The Council received a complaint from a reader and enquired through the man’s former rugby league club if the man had any views on whether the Council should or should not take a complaint forward and the club indicated no objections. The Council asked the publication to comment on whether it took reasonable steps to avoid intruding on the man’s reasonable expectations of privacy (General Principle 5) and to avoid publishing material which has been gathered by deceptive or unfair means (General Principle 7), unless doing so is sufficiently in the public interest.
The publication said that the story was in the public interest as the man is a renowned rugby league player and a community leader and role model engaged with the advancement of youth, indigenous welfare and other social issues. It also said that a full account of the man’s decisions to rehabilitate from alcohol addiction and to treat his mental illness is an important story to tell and made the article squarely in the public interest.

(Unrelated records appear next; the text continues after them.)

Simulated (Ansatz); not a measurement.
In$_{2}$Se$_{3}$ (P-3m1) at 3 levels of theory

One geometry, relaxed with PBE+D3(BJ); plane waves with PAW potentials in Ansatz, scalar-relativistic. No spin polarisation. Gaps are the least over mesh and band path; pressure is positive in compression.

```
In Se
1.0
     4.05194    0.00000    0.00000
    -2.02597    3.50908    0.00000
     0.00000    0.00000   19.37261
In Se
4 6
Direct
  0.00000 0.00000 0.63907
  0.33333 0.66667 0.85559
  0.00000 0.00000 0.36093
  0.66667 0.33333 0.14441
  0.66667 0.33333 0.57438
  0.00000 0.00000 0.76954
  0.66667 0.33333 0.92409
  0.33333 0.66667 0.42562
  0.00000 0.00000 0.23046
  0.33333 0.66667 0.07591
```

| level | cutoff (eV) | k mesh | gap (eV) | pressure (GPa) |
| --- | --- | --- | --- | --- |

The publication said the man travelled to Brisbane in his capacity as a game ambassador to attend Magic Round with duties over the whole weekend. He completed press related duties on the Friday and then went missing for the next three days. It noted that the man should reasonably have anticipated there would be a significant level of public interest in his whereabouts and what occurred when he went missing.
The publication also said that, while much of article referred to events which took place in a private residence, a full report of the man’s actions were very much in the public interest and that it carefully considered all the information it received from the witness in the residence, and chose to publish only the parts it considered to be in the public interest.
The Council’s Standards of Practice applicable in this matter require publications to take reasonable steps to avoid intruding on a person’s reasonable expectations of privacy unless doing so is sufficiently in the public interest (General Principle 5) and to avoid publishing material which has been gathered by deceptive or unfair means (General Principle 7) unless doing so is sufficiently in the public interest.
The Council notes that public figures, including some current or former national sports players, can have a reduced expectation of privacy and there can also be a public interest justifying intruding on their reasonable expectations of privacy. The Council accepts that the man is a renowned player, has a very high profile and was a role model. Given the man apparently disappeared from Magic Round activities (a major public event) without warning or explanation, the Council considers that the man’s reasonable expectations of privacy were reduced and that there was a public interest in reporting the circumstances in which the man withdrew from these activities. The Council concludes that the publication took reasonable steps to avoid intruding on the man’s reasonable expectations of privacy unless justified in the public interest. Accordingly, the publication did not breach General Principle 5.
As to General Principle 7, the Council notes that the witness provided information to the publication about events that occurred inside the residence, as well as copies of communication from the man’s family and friends. However, on the information available, the Council is not satisfied that this information was gathered by deceptive or unfair means. Accordingly, the Council considers the publication did not breach General Principle 7.
Relevant Council Standards
This Adjudication applies the following General Principles of the Council:
Publications must take reasonable steps to:
5. Avoid intruding on a person’s reasonable expectations of privacy, unless doing so is sufficiently in the public interest.
7. Avoid publishing material which has been gathered by deceptive or unfair means, unless doing so is sufficiently in the public interest.